# 44 Vault-account custody of crown jewels

> v0.0.3 · role: Prevent · edition: All (1 license) · [policy: #28 · #15, #29](https://docs.google.com/spreadsheets/d/1nOztaPd1Y7eNeRSR_hdovYy-ncpx-bAx/edit?usp=sharing&ouid=115159875779023172526&rtpof=true&sd=true)

Crown-jewel documents are owned by a locked, licensed account that nobody works from — no mail flow, no OAuth grants, no daily sign-in — and access to them is granted out of it per file, read-only and time-boxed. Because the files sit outside every working user's Drive, compromising a working user does not reach them: the blast radius of a phished employee stops at what they were explicitly and temporarily granted.

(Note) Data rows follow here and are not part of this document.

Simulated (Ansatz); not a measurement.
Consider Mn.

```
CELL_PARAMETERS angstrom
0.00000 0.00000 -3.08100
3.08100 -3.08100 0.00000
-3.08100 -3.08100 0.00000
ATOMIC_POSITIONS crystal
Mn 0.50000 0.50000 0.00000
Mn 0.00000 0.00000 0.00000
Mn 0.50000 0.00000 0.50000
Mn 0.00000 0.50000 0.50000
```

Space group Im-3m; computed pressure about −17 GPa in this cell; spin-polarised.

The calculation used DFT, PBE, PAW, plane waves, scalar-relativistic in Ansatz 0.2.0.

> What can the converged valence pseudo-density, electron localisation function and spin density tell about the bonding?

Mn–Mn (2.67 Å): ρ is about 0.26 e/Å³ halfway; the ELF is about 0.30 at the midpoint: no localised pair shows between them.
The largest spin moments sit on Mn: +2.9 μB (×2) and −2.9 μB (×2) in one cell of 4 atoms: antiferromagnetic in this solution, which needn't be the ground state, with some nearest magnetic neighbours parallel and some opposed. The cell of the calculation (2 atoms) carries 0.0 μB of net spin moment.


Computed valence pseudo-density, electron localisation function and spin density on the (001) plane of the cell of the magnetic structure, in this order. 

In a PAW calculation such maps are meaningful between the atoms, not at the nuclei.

Documentation: [Transfer Drive files to a new owner as an admin](https://knowledge.workspace.google.com/admin/drive/transfer-drive-files-to-a-new-owner-as-an-admin) · [Share files and folders in Drive](https://support.google.com/a/users/answer/9310248)

## Caveats

- The custody account's own credentials become a single point of failure — it needs break-glass custody (№36, №43) and must be inside the audit-the-auditors alert scope (№61).
- There is no single Admin Console screen for the pattern — Drive can enforce both halves of a grant once it is made (the Viewer role blocks editing, and on eligible editions a per-user access expiration date revokes access automatically), but nothing enforces that the grantor actually picks Viewer and sets an expiry, so the granting discipline is still the control.

_Process control — carried out offline; no Admin Console walkthrough._

## Ongoing maintenance

- **[requires a human]** Per policy: rotate the sealed credential and update the custody record.

## How to verify

1. Check the custody record for the Vault account, confirm its credential is sealed, and verify the account still holds only the Vault privileges it should.